John R Pierce wrote:
On 12/1/2017 11:32 AM, hw wrote:
So this would mean that the database (running on a different server) takes almost two times as much as foo --- which I would consider kinda excruciatingly long because it´s merely inserting rows into two different tables after they were prepared by foo and then processes some queries to convert the data.
The queries after importing may take like 3 or 5 minutes. About 4.5 million rows are being imported.
so you're missing about 25 minutes, and maybe 5 minutes is spent post processing, so thats 20 minutes spent in the data insertion?
Yes, with the 15 minutes actually spent on foo spent on converting the fields and sending them to the server, which I think is pretty good.

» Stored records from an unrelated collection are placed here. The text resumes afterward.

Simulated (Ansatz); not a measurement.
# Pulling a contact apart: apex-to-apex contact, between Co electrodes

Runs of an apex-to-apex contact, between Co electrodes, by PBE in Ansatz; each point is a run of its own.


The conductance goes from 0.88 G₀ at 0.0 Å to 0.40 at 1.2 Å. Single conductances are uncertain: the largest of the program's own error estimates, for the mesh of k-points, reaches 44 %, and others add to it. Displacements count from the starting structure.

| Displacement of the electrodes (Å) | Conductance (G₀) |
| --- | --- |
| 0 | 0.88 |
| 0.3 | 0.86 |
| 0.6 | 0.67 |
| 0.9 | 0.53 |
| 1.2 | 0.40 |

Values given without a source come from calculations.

inserting one row at a time? or in batches? remeber a database server is going to do commits after each transaction, which forces the data to be flushed to disk. 4.5 million seperate row transactions, yeah, I could see that taking some time, plus add that many network round trips, etcetc. if the db server just has a single SATA disk, you're doing 9 million committed writes combined to the two tables? 20 minutes for 9 million inserts, thats 7500 per second.
They are inserted one row at a time, during one transaction for each of the CSV files. I´d have to figure out how to insert them in batches, that might yet be faster. I could easily stack up 1000 rows or so and then insert them all at once, if that´s possible.